3. Link and embed. This is the only way in which content in e-journalism differs structurally from printed matter. It is a substantial advantage because you can show what public sources you use, point people who want to know more in the right direction, and give your audience an idea of what you're writing about. Don't expect too much about it though: if there are no cookies only a paltry few people will actually watch those viddies and click those links. Still, it is an asset because it actually gives e-jounalism a higher degree of transparency than printed journalism - if done well.

4. Don't merely report. This is an advice about art journalism in general. There is only so much you can say about each individual art work and you'll quickly start repeating the same adverbs and metaphors. Plus it's not really interesting to say about each of them, it's good, it's not so good, it's fantastic, it's so so. Even if you give arguments for those judgements you'll end up repeating the same arguments time and again, which will make you look pedantic no matter how hard you try to be open-minded because you have to be consistent all the same. My solution to this has been to write about how particular works and performances represented current developments in the arts at large - giving an introduction to "what is 'contemporary'" by blogging Something Raw, for instance. Even so, I have often felt like a wine-taster when writing about contemporary music - lacking the technical knowledge to give a detailed analysis of the musical structure, there was no other way of describing the music than evocatively and paraphrastically. Which is also one reason why embedding is so important, if the material is available. If you can show it, there is less need to describe it at length.

5. Accept your mistakes. In each blog there will be inaccuracies, and every now and then you'll make a mistake so embarassing it makes your eyes bleed. No matter how hard you collect data, you will always find out while writing that you miss one important bit at least. Fortunately, you can correct afterwards. It helps if you're not too particular about your own judgement; and if you want to give a crushing review of something, make sure you get the facts right.

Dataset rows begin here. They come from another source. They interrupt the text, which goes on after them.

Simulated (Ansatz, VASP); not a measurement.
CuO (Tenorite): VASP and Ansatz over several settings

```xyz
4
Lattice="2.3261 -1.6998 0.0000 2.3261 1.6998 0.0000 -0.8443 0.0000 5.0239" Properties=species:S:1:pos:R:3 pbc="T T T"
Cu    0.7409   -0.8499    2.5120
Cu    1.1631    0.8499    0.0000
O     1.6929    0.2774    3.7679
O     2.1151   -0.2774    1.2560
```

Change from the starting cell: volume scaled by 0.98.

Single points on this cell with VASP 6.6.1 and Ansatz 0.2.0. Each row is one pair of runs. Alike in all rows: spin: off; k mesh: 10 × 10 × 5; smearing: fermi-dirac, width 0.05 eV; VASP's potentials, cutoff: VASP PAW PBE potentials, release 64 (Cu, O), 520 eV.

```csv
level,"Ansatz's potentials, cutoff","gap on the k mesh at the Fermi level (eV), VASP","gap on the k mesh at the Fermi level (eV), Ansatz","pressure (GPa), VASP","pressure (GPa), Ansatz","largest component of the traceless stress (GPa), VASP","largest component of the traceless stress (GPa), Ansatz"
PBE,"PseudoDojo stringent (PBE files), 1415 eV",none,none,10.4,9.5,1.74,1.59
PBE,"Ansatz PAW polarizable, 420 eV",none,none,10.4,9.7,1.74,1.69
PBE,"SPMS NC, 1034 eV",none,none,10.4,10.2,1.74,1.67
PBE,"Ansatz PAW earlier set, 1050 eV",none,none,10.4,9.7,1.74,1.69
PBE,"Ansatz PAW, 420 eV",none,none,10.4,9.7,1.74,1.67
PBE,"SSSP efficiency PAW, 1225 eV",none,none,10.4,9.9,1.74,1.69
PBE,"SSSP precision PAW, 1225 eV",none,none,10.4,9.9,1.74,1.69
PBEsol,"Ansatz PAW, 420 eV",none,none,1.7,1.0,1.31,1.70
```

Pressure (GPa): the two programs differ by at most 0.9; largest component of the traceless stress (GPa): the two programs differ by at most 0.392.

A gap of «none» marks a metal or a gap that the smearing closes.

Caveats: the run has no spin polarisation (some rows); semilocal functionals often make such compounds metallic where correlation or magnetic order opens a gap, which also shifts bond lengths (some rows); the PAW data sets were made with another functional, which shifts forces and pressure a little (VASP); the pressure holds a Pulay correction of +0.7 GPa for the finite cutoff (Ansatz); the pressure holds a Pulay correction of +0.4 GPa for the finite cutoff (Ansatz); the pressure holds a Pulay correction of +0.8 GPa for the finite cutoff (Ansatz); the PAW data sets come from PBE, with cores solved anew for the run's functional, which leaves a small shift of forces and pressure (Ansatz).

6. Don't be unnecessarily critical. No one is helped with negative judgement if there isn't a more general point to be made from it. If you don't know what to say about something, or if you think it's so-so, don't write about it. There's enough to write about anyhow. Only if criticism is really well-deserved - if the work is pretentious and doesn't live up to its pretensions, or if it could provoke an interesting discussion - it is worth the candle. Good criticism is a conversation-starter. "You suck" is a conversation-stopper.

7. Blogging ain't hip anymore. Half a decade ago, everybody was starting up their own blog. Most of these blogs now lie vacant and rightly so. People are now doing their daily chit-chat on facebook and only the bloggers that are willing to spend a lot of time on quality blogging still can get something out of the medium. The great problem, however, is visibility. E-journalism can only survive if there is a community: facebook friends that read your blog, and websites that repost or link to it. In this respect, e-journals might have a higher viability than blogs because they are better at community building; on the other hand, blogging is a lot more flexible because you can do it on your own at the moment you like.

8. The archive. That is the last main advantage of blogging over printed journalism, and it is also why substantial amounts of newspaper content are cast in a blog format in the online version. What you posted in the past is much easier to retrieve. This is also a reason for posting not too much crap and ad-hoc musings. People must enjoy browsing through your blog.

9. Always re-read before you press 'publish'. And re-read afterwards. On average, I re-edit a text three times after I posted it, no matter how carefully I check beforehand.